Straight to the heart of Romans – a second free chapter

Straight to the heart of Romans – a second free chapter July 22, 2011

Today I can share with you by kind permission of Monarch the second chapter of my friend Phil Moore’s new book Straight to the heart of Romans. The third will be made available to those who subscribe to my email newsletter.

 

IT’S PERSONAL (1:1-7)

“… the gospel of God … regarding his Son.” (Romans 1:1&3)

Romans may be brilliant, but it isn’t easy reading. It is the sixth of Paul’s thirteen New Testament letters and the only one he wrote to a church which he had neither planted nor visited,[1] which often makes it feel more like a lecture than a letter. Paul livens up his monologue by heckling himself with questions, and tries to build bridges by naming lots of mutual friends in chapter 16, but none of this can stop Romans from feeling like a theological essay. It lacks the intimacy of 1 Thessalonians or the tailor-made teaching of 1 Corinthians. But don’t let that fool you that this letter isn’t personal.

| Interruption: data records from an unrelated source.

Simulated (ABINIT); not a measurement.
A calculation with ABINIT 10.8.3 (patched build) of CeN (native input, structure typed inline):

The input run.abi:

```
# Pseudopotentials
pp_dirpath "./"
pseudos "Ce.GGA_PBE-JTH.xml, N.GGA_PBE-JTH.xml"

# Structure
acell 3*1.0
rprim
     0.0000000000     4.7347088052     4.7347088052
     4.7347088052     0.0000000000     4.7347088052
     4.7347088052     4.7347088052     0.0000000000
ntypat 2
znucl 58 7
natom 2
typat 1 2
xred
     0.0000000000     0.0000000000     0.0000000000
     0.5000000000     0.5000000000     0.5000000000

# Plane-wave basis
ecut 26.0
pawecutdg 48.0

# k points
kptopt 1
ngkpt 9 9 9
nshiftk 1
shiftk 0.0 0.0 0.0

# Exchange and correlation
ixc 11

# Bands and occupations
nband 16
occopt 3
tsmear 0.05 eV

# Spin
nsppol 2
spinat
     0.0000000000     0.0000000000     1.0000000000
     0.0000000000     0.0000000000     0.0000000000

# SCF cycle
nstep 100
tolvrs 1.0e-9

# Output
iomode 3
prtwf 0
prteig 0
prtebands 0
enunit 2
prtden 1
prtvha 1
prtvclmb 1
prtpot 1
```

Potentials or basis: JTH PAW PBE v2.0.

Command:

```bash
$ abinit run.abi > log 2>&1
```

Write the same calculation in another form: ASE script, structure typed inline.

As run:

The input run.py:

Romans isn’t primarily about sin or righteousness or justification or the role of Israel. It is about “the gospel of God … regarding his Son”. In case we miss that Paul’s message is primarily about a person, he also urges Timothy in another letter to “Remember Jesus Christ, raised from the dead, descended from David. This is my gospel.”[2]

We need to note this as we start Romans, because so many people read the letter as a Gospel formula that sin plus the cross plus repentance equals justification. Unless we grasp that the Gospel is about a Jewish man, descended from King David, who was revealed as God’s Son when he raised him from the dead, then we will misunderstand Paul’s teaching in 10:9.[3] We will treat it as a call to respond to the Gospel by following a formula, when in fact it is a call to respond to the Lord Jesus as a person.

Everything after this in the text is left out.